V2 SDK Provider is unexpectedly removing a nested block from state

:wave:t2:

So I’ve discovered an issue with our provider (still currently using the v2 SDK) that I’m not sure how to resolve because it’s unclear to me how it is even possible in the first place.

I have a ‘service’ resource that contains two nested blocks ‘A’ and ‘B’ (within our provider these nested blocks are setup as their own resources of sort and so they have their own CRUD lifecycle functions).

When it comes to our provider processing these nested blocks, they are done in the order ‘A’, then ‘B’.

I add the nested block ‘B’ to my service resource config and I successfully run a terraform apply. This results in the main ‘service’ resource and the nested ‘B’ block resource both being created via our API.

The problem occurs when I add to my config an incorrectly configured nested block ‘A’, while at the same time removing the nested block ‘B’ from the configuration.

What happens (I’m using TF_LOG=TRACE) when I run terraform apply I see that our Terraform provider calls our API for the nested block ‘A’ (remember A is processed first by our provider) and the API returns an error (because we configured the nested block with an invalid attribute value). The Terraform provider then reports the error and stops. There is no call to our API for deleting the nested block ‘B’ and so that item still exists as far as our API is concerned.

Inside our Terraform provider it is setup such that ‘A’ is always processed before ‘B’ (hence why in the logs we can see the API for ‘A’ was called first, and because that failed we didn’t see a call to our API for ‘B’).

But if I now run terraform show, I can see two things:

  1. Our ‘A’ nested block attribute exists in our state (with invalid value).
  2. Our ‘B’ nested block attribute is removed from the state.

Neither of which I expected because of the error returned when trying to create ‘A’.

I expected, once our Terraform provider had returned the error from the ‘A’ block’s Create function, because of the error, for no state changes to have been made.

Similarly, because the ‘B’ block’s Delete function was never actually called, I again expected there to be no state changes.

But clearly the state has been updated and this is confusing to me.

Any ideas why this might happen?

Thanks.

Can you share some code or logs?

My understanding is that only whole resources have Create functions (that Terraform knows about) - but you seem to be suggesting your blocks have Create functions too… is that an extra abstraction you have built on top of SDKv2 yourself?

Correct it’s an extra abstraction layer. I don’t fully understand it as I’ve inherited this code base but you can see the implementation here…

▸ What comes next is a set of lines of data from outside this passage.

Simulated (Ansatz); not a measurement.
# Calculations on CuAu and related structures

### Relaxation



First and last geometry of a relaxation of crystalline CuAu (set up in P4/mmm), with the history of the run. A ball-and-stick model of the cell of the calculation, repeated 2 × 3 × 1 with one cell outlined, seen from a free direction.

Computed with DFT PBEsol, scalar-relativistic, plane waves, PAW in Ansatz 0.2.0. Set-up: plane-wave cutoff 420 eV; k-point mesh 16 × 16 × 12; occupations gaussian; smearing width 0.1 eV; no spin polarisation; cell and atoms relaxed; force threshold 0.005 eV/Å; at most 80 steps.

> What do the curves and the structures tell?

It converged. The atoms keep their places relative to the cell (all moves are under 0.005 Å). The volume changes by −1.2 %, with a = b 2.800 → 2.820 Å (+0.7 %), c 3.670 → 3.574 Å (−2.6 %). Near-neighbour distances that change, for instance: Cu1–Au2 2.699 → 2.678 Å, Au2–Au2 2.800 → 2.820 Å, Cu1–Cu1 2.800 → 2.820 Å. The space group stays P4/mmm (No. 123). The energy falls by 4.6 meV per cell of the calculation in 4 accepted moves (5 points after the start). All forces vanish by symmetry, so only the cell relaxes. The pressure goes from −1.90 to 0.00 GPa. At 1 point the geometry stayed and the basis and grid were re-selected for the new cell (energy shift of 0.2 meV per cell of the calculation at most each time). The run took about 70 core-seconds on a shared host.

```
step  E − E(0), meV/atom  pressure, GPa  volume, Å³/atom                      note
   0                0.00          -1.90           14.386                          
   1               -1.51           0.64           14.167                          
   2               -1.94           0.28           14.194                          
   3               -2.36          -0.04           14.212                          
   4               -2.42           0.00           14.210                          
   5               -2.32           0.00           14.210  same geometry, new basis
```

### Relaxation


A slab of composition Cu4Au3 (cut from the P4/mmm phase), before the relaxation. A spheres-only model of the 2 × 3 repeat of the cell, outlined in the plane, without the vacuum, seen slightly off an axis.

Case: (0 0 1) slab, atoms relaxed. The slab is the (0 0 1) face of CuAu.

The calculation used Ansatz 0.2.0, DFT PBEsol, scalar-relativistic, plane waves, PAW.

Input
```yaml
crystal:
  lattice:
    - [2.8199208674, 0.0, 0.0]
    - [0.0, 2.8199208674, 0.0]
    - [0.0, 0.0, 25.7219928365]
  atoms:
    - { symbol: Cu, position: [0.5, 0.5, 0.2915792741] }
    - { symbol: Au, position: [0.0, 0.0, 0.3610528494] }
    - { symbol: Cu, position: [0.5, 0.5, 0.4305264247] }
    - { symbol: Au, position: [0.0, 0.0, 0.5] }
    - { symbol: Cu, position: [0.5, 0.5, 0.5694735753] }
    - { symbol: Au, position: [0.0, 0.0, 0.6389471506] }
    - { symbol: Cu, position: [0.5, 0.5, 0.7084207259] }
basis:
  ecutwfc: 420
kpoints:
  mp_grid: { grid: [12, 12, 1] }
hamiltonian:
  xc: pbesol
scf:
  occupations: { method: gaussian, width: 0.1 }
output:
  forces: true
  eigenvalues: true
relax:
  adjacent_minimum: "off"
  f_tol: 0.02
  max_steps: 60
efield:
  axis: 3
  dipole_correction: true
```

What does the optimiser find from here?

An example resource is terraform-provider-fastly/resource_fastly_service_vcl.go at main · fastly/terraform-provider-fastly · GitHub and an example nested block would be any of the listed items in that file, like…

Your code is incredibly complex, and I couldn’t figure out what was going on… but what you said made me think of some other weird behaviour I have seen, and I was successfully able to mock up a dummy provider that reproduced the issue.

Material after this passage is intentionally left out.